The Environmental Protection Agency has acted quickly on the president’s orders to issue emissions limits for new power plants, sending a draft of the proposed rule to the White House on Monday, according to Politico.
Last week, President Barack Obama announced that he was directing the EPA to issue greenhouse gas emissions limits for new and existing power plants, which critics argued would hurt the coal industry.
The EPA has already acted on the president’s orders to limit emissions from new power plants, which could foreshadow that the agency will also move swiftly in issuing emissions limits for existing power plants.

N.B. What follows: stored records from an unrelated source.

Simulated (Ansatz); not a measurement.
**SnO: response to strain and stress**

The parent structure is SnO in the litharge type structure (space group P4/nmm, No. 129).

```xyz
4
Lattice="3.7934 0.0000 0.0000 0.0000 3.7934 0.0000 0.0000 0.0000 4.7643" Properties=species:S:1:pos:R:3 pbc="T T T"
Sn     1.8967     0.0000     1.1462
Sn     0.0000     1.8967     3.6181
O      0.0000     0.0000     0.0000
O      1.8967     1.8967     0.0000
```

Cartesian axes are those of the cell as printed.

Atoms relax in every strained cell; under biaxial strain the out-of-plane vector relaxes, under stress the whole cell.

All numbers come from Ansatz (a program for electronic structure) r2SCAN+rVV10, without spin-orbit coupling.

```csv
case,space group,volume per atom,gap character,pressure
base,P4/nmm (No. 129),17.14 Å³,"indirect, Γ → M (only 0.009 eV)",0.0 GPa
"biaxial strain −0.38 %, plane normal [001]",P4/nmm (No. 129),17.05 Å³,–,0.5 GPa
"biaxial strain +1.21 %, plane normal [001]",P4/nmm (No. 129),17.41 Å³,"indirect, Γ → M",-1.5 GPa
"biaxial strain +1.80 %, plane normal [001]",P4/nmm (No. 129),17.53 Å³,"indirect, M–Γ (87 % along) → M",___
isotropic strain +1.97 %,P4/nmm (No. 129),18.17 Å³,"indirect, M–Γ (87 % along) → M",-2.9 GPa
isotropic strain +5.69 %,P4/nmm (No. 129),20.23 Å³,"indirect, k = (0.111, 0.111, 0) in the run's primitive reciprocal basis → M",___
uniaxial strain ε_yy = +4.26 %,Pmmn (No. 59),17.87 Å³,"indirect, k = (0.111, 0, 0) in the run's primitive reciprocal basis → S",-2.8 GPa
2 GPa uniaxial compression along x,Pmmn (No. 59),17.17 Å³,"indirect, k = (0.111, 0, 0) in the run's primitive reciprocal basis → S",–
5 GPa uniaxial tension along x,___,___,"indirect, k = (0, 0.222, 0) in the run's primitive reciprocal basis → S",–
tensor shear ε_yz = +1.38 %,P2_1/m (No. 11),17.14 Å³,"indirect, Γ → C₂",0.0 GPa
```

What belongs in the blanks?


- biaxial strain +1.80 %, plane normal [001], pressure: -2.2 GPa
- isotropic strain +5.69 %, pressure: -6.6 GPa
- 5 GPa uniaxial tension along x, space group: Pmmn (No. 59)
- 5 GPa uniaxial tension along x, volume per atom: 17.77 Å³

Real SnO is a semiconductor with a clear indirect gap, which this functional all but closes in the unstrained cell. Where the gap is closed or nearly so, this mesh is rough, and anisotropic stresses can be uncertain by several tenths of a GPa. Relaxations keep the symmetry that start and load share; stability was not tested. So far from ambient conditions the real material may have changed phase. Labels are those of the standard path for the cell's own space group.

The content of the draft may not become public for months. Politico reports that it “may be significantly weaker than an April 2012 draft that had seemed vulnerable to industry legal challenges.”
Earlier this year, the EPA missed a deadline to finalize emissions limits for new power plants, angering environmental groups. The proposed limits would have effectively banned the construction of new coal-fired power plants unless they utilized carbon capture technology, which is not commercially viable.
The Obama administration’s new plan to address global warming includes funding for carbon capture technology as part of $8 billion in loan guarantees, but critics argue that the administration is simply continuing its “war on coal.”
“After failing to get congressional approval for his partisan environmental agenda, President Obama has announced that he will unilaterally forge ahead with his job-killing plan,” said West Virginia Republican Rep. Shelley Moore Capito. “In 2008, then-Senator Obama made threats to ‘bankrupt’ anyone who wants to build a new coal-fired power plant, and over the years he has used the Environmental Protection Agency as a way to accomplish that goal.”
The administration’s plan has also been criticized as being a “backdoor energy tax.”
“Because the president knows that he cannot possibly advance this backdoor energy tax through even the Democrat-controlled Senate, he much prefers to force his agenda through the Environmental Protection Agency and other federal bureaucracies where political appointees and loyal White House lieutenants can accomplish through executive fiat what he never could through legislation,” said Thomas Pyle, president of the Institute for Energy Research.